The visible vectors from the previous N time instances, denoted as \(\mathbf{v}_{<t}\), influence the current visible and hidden vectors. The probability distributions are defined in (6).

$$\begin{aligned} \begin{array}{c} p_{\text {C}}(v_{i}|\mathbf{h},\mathbf{v}_{<t})=\mathcal {N}(c_i+ \sum _{j} h_{j}w_{ij},1),\\ \\ p_{\text {C}}(h_{j} = 1 |\mathbf{v},\mathbf{v}_{<t})=\sigma (d_j + \sum _{i} v_{i} w_{ij}). \end{array} \end{aligned}$$
(6)

where,

$$\begin{aligned} \begin{array}{c} c_{i}= a_{i} + \sum _{p}A_{pi} v_{p,<t},\\ \\ d_{j}=b_{j} + \sum _{p}B_{pj} v_{p,<t}. \end{array} \end{aligned}$$
(7)

The new energy function \(E_{\text {C}}(\mathbf{v}_{t},\mathbf{h}_{t}|\mathbf{v}_{<t})\) in (8) is defined in a manner similar to that of the RBM (4).

$$\begin{aligned} \begin{array}{rcl} E_{\text {C}}(\mathbf{v}_{t},\mathbf{h}_{t}|\mathbf{v}_{<t})&{}=&{}-\sum _{i} (c_{i}-v_{i,t})^2/2 - \sum _{j} d_{j} h_{j,t}\\ &{}&{}- \sum _{i,j} v_{i,t} w_{ij} h_{j,t}, \end{array} \end{aligned}$$
(8)

Note that A and B are matrices of concatenated vectors of previous time instances of \(\mathbf{a}\) and \(\mathbf{b}\).

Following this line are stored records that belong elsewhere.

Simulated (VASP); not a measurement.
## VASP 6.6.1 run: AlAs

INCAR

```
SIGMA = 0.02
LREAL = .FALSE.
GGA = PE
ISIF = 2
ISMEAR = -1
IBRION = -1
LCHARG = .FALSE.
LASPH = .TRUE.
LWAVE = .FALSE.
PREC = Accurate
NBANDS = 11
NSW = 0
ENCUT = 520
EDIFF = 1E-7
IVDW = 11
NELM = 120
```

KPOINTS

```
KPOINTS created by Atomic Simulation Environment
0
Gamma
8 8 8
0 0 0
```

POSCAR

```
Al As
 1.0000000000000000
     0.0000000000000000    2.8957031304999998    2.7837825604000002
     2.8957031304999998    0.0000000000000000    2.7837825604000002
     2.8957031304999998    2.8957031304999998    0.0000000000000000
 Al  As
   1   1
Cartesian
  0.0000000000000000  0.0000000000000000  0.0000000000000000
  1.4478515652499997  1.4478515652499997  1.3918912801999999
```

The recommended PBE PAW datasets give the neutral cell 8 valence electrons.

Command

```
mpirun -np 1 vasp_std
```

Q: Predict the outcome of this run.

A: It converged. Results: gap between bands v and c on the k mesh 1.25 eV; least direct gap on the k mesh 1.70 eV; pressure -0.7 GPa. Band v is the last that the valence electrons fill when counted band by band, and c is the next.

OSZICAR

3.3 Multimodal Conditional Restricted Boltzmann Machines (MMCRBMs)

The extension of the CRBM to multimodal is straightforward as shown in Fig. 1c. We define a Gibbs distribution over a multimodal network of stacked CRBMs, letting \(p_{\text {MC}}(\mathbf{v}^{1:M}_{t},\mathbf{h}^{1:M}_{t},\mathbf{h}^{F}_{t}|\mathbf{v}_{<t}^{1:M})\) denote the distribution (9). This is similar to the approach proposed in Srivastava and Salakhutdinov (2012) and Ngiam et al. (2011) except that we use CRBMs as our main building block instead of RBMs or auto-encoders. This enables us to model the temporal nature of the time-series data.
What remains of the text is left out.